Platform: Xbox 360, PlayStation 3, PC
Reviewed by Darryl Linington
Let’s face it, most first-person-shooters place very little focus on the single-player campaign; however, one title seems to try and break the mould, that one title is Metro: Last Light.
Warning: Spoilers ahead if you have not completed Metro: 2033.
Metro: Last Light is set one year after the ending of Metro 2033. The ending where Artyom had made the choice to call down the missile strike on the Dark Ones. Skip forward to present day and Artyom and the Rangers have occupied the D6 military facility; however, this time around Khan, the nomad mystic, arrives in order to tell Artyom and the Rangers that a single Dark One survived the ill-fated missile strike. The very same Dark One that they believe is the key to humanity’s future.
Artyom is then sent to the surface to rid the world of the last Dark One; however, something happens which sets Artyom’s story on a different path. A path that not only highlights the current danger, but also highlights the struggles of the remaining survivors who are fighting against each other in order to claim whatever remaining resources there are… instead of standing together to fight the dangerous creatures that populate the surface.
Metro: Last Light’s storyline is deep, intriguing and well-crafted during the first few hours; however, it slowly becomes slightly anticlimatic towards the end. This is redeemed however by the games ability to depict a storyline, throughout, which is not only the main characters, but also involves those around him. You see, while experiencing Metro: Last Light’s story you can listen into various conversations that happen around the Metro. While some are in-depth and entertaining, others can be slightly regular and mundane, which just makes Metro: Last Light all the more authentic.
Overall, when it comes to story, Metro: Last Light allows you to experience a world that will captivate you and a storyline that will entertain you… just be aware that the ending is a bit of a downer, although, the entire game is a worthwhile experience overall.
When it comes to gameplay, Metro: Last Light is not your average run and gun first-person-shooter. This is due to the fact that enemies are a plenty, but ammo is ultimately scarce. Also factoring into the difficult setting of the game is the fact that you need to have air-filters and a gas mask to venture on the surface, which much like ammo, is hard to come by. While all of this may seem natural in the world of Metro: Last Light it is all actually rather frustrating. You see, the path you take is pretty linear. So, if you end up on the surface without any air-filters then you will probably have to reload a previous section of the game in order to scavenge as many air-filters as humanly possible – because, without them Artyom will barely last a minute on the surface.
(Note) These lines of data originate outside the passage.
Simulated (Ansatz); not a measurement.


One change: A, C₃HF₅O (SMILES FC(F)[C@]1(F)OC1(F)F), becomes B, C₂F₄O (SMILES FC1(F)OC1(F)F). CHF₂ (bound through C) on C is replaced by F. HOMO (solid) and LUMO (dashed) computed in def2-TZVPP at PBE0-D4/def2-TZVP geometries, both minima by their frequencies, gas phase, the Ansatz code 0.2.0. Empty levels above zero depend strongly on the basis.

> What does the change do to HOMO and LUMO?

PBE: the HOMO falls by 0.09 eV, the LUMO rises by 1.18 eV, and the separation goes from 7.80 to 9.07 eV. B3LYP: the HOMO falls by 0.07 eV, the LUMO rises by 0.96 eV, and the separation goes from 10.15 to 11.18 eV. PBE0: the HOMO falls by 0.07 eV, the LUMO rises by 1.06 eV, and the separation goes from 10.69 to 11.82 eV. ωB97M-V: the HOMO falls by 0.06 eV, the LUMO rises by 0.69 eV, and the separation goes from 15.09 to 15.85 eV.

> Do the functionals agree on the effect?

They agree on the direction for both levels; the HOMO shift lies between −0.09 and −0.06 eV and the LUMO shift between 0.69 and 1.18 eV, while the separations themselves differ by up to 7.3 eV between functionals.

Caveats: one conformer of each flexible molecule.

There was one section of the game where I could literally sprint from one end to the other without using a gas mask; however, much larger sections will not allow you to do this. Furthermore, if the area is populated by the games vicious beasties then you will probably be mauled to death while suffocating, which is not entirely the best way to go… right?
As stated above, enemies are fierce; however, Metro: Last Light seems to suffer from various technical difficulties and A.I issues. These issues can be seen when you are either attacked left, right and centre by mutants or blatantly ignored by them. There were a few times where I could simply stroll up to an enemy and not have them notice me even though I was pretty much waving a gun in their face. Additionally, the damage system seems to be slightly skewed. This was due to the fact that at one stage I could drop a mutant, on the surface, with one shot in certain areas; however, in others I would have to unload clip upon clip in order to pacify them.
Furthermore, Metro: Last Light has a tendency of freezing up your console as soon as things get a little too intense. Throughout my entire 10 hour playthough I had to restart my game around about five times. While this was indeed frustrating, Metro: Last Light’s interesting storyline kept me coming back for more – even though the game is in desperate need of a patch or two.
Graphically, Metro: Last Light exceeded my expectations when it came to the games overall look and feel. Each character and enemy model has been crafted with great detail. This detail is further expanded by the games stunning set-pieces and beautiful environments. Furthermore, Metro: Last Light does a great job when it comes to lighting as well as water effects. During most first-person-shooters one can fire off a round into water and be rather disappointed at the results; however, it seems as though the developers have placed a lot of work into making the bullet’s splash head up into the air as well as drop down into the water naturally. This is something you don’t get to see in games of this stature, which was actually rather pleasant to witness.
Another thing that I would like to point out is the fact that Metro: Last Light features a fair amount of nudity. Yip, that’s right… naked people! While this was indeed a surprise to witness at first, it just goes to show that developer 4A Games has not opted to censor anything from players in Metro: Last Light. This is one thing that I appreciate most about this title as it does not sugar coat the world around you.
While Metro: Last Light is a stunning title, it does however suffer from various graphical glitches. These glitches include screen tear, random floating objects and character models passing through what seem to be solid objects. Additionally, when you follow a few NPCs around an area, you will notice that at the end of their path they may start doing something random with what seems to be an invisible object.
While the above mentioned graphical glitches are pretty much expected in a game of this size, they will not ruin your overall experience. I did however happen to get stuck underneath the games map. This only happened once, as I was unable to replicate the factors that caused it, despite trying.
Metro: Last Light features a slightly uneven voice cast. While some characters have been voiced to perfection, others seem to sound as though they have been voiced by some random person who seemed to fit the part. You will have to listen out to the various conversations in order to pick this up; however, it is pretty easy to come across. Apart from the uneven voice acting, the overall world and environments featured within Metro: Last Light sound rather authentic. The game uses its musical score rather well and does not con the player into thinking that something scary is waiting around a corner when it is clearly not.
Metro: Last Light features an amazing setting that not only draws the player in, but also makes them want to venture further into the games rather unique storyline. While gameplay can be on the frustrating side, it is still worthwhile to experience what Metro: Last Light has to offer.
All in all Metro: Last Light should take you around 10 to 12 hours to complete; however, the game does include various difficulty settings to extend upon the overall experience as well as add lasting appeal. While not recommended for first time players, Ranger Mode offers up combat that is even more deadly than the Original Mode featured in the game. So, if you are looking for a challenge be sure to check it out.
Overall, Metro: Last Light may need a patch here and there, but it is still a game that took a lot of risks while managing to exceed overall expectations.
Lasting Appeal: 9/10
Predominantly reviewed on the Xbox 360.